Down's time had been a year or two when it should have been an era.

On the eve of this year's championship, he reiterated the point. He might have had twice as many All Ireland medals as Kieran McGeeney but he had far more respect for McGeeney's team than his own. McGeeney had six Ulsters, a league medal, played in six All Ireland semi-finals.

Down had won a championship but they had not been a championship team.

Armagh, even if they had never won it all in 2002, had been a championship team.

The same principle applies in every sport. Ever before the nirvana that was Cardiff, 2006, Munster were a European championship team;

Northampton, though they had won a championship, could never claim that. Phil Mickelson was a Major player before he ever won a Major.

Hurling's no different. In 2001 Tipperary won a championship and seemed destined to become a championship team.

But when Nicky English departed that set-up, so did that aspiration.

Others have filled that vacuum. Cody's Kilkenny. Donal Og's Cork. And Justin's Waterford have tried valiantly too.

Today for them is primarily about securing the best passage possible to an All Ireland final, it's about more than that too. To win a Munster championship the way they did in 2002, to win a Munster championship the way they did in 2004, to contribute to an All Ireland semifinal like they did in 2006, to win the league like they did in 2007, and to then win another Munster championship and reach an All-Ireland final in 2007, then Waterford, by any fair-minded person's standards, have proved themselves as a championship team.

Already they have done things for the game that silverware can never measure. If it weren't for this team, the Munster championship would be a Cork-Tipp duopoly, or, given the state of its Leinster counterpart, probably dead.

By virtue of their crackers against Cork and Tipp . . . in Munster alone . . . they've helped keep the old competition alive.

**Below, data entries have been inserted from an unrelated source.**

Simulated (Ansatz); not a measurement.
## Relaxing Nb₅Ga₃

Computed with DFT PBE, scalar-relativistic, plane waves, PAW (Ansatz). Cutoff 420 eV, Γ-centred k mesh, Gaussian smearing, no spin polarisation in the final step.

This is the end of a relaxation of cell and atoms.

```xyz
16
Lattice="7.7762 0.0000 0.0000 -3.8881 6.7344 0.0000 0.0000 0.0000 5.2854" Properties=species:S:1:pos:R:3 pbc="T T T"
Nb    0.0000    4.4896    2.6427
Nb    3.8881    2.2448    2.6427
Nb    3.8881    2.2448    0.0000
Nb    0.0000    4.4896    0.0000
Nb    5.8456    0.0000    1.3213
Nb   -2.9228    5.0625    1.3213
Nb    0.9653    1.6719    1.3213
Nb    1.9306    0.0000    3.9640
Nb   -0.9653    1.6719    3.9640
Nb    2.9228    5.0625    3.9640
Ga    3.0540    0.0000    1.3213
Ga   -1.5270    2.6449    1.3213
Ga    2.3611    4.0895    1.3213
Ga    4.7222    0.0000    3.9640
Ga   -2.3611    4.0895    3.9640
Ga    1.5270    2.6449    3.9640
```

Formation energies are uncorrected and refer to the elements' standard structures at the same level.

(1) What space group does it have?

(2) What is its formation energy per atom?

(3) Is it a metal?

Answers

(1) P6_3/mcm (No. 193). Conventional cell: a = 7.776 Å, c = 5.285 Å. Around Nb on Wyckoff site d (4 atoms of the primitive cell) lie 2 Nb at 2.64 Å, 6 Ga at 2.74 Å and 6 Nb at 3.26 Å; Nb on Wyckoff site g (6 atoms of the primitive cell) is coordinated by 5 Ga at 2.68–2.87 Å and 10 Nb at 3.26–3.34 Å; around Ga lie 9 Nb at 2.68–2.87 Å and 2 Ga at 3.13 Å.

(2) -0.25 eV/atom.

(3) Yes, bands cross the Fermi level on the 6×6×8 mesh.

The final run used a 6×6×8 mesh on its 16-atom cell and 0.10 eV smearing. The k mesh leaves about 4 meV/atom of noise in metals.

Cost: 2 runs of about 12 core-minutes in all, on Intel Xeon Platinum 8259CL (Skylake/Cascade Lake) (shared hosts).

And when did a hurling side last thrill and move you so much? Not since Offaly, Wexford and Clare were at full throttle in the revolution years, and even some of those sides hardly made use of their licence to thrill as frequently and as fragrantly as Waterford. Just think of Mullane's three goals (and two fingers) in the 2003 Munster final; his five points in Nowlan Park a month later; Flynn's ground stroke that nearly took Donal Og's head off in Thurles in 2005; the beauty of each of their 21 points, especially the one Ken McGrath doubled from midfield, in Ennis that year; the drama of last year's All Ireland semi-final. And that's just keeping it to games they've lost. Justin McCarthy said recently he didn't want to be the manager of "any old team". On that front, he's been hugely successful.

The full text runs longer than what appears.